Because the utility model discloses a power is done to the alternating current, it is preceding, back electrode 1, voltage between 2 changes in real time, make the electric arc that adopts the alternating current plasma ignition technique to form easily receive the disturbance to extinguish, the stability of flame is relatively poor, therefore, in the embodiment of preferred, this back electrode 2 is continuous with the live wire of power through high frequency arc ignition device (in the figure), high frequency arc ignition device 11 is the high frequency oscillator who uses step up transformer as main constitution, be used for converting the low frequency signal of its input into high frequency high voltage signal, that is to say, produce the electric arc that high frequency electric spark trails and light the extinguishment through high frequency arc ignition device 11, keep electric arc steady burning. Since the structure of the high-frequency arc ignition device is well known to those skilled in the art, it will not be described in detail.
In a preferred embodiment, as shown in fig. 5 and 6, the swirl inlet ring 4 is circular, and a plurality of air inlets 41 are arranged on the circumferential wall of the swirl inlet ring along the tangential direction, so that compressed air entering from the air inlet pipe 42 of the gun can form a rotating air flow after passing through the air inlets 41, thereby fully prolonging the arc length formed by the ionized air flow, and because the arc voltage is increased along with the increase of the arc length, the utility model can work with lower current under the same power, and further greatly reduce the burning loss of the electrode.

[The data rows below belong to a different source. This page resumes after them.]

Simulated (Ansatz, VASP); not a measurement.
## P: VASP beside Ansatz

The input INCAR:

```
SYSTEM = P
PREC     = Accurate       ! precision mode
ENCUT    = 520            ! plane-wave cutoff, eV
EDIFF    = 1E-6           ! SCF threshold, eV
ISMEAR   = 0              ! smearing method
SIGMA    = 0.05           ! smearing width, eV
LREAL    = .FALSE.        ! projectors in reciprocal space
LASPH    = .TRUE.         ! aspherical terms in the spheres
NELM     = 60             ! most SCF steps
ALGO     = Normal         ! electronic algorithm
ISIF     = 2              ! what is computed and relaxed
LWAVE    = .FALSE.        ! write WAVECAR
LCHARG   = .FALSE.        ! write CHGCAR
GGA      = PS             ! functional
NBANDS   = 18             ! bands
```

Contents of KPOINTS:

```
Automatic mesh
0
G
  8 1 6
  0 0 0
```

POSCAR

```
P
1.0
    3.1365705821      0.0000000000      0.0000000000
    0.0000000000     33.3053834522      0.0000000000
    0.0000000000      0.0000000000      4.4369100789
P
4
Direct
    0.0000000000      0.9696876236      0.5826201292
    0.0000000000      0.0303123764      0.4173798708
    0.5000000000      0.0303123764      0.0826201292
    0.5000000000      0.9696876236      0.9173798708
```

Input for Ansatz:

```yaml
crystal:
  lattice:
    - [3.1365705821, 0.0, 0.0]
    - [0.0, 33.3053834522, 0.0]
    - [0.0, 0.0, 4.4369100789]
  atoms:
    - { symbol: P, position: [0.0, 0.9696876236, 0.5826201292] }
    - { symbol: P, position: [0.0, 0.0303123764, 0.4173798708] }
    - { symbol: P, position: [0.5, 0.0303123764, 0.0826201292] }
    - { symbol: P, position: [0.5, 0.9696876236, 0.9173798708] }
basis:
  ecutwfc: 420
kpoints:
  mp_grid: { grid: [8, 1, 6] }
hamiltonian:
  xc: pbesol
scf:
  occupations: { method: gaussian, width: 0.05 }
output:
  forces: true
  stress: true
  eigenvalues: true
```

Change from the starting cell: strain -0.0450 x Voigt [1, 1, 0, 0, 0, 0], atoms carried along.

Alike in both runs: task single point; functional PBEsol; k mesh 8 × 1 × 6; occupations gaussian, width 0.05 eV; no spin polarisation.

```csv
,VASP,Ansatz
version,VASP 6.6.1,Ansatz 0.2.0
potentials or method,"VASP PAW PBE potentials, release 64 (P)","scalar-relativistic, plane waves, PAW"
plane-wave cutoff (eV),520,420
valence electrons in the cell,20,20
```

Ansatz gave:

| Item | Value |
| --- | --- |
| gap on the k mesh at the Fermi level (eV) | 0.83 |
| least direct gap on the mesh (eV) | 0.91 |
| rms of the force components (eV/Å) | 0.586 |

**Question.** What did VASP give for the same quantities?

As shown in fig. 3, the areas of the opposite end faces of the front and rear electrodes 1, 2 are larger than the cross section of the electrodes themselves, and the opposite end faces of the front and rear electrodes 1, 2 have a certain taper, that is, the inner sides of the end faces of the front and rear electrodes 1, 2 are protruded relative to the outer sides, so that the gap between the inner sides is smaller than the gap between the outer sides, and after the compressed air enters from the cyclone air inlet ring 4, the compressed air is introduced into the gap with the smaller inner side from the larger gap on the outer side, thereby facilitating the air flow to flow between the electrodes, and enabling the rotational air flow of the ultrasonic band to be more easily ionized by the arc between the front and rear electrodes 1, 2.
The outside of front electrode 1 is equipped with preceding water cooling system, particularly, the utility model discloses still include a preceding sleeve 51 of being made by the metal, preceding water cooling system includes runner 52, inlet tube 53 and outlet pipe 54 that form between this preceding sleeve 51 and front electrode 1, and this inlet tube 53 and outlet pipe 54 communicate with this runner 52 respectively. In the present embodiment, the protruding platforms 12 are disposed at two ends of the front electrode 1, the front sleeve 51 is disposed outside the front electrode 1, and two ends of the front sleeve 51 are respectively and fixedly connected to the protruding platforms 12 at two ends of the front electrode 1, so that a flow channel 52 is formed between the front electrode 1 and the front sleeve 51; the radial upper and lower parts of the front sleeve 51 are provided with mounting holes, a water inlet pipe 54 and a water outlet pipe 55 are respectively and hermetically mounted in the mounting holes at the upper and lower parts and are respectively communicated with the flow passage 53, cooling water enters the flow passage 53 from the water inlet pipe 54 and flows out from the water outlet pipe 55 after cooling the front electrode 1, and the circulation can lead the cooling water to take away high heat energy applied to the electrode by electric arc, so that the front electrode 1 can be well cooled, and the possibility of electrode burning loss due to high temperature is reduced.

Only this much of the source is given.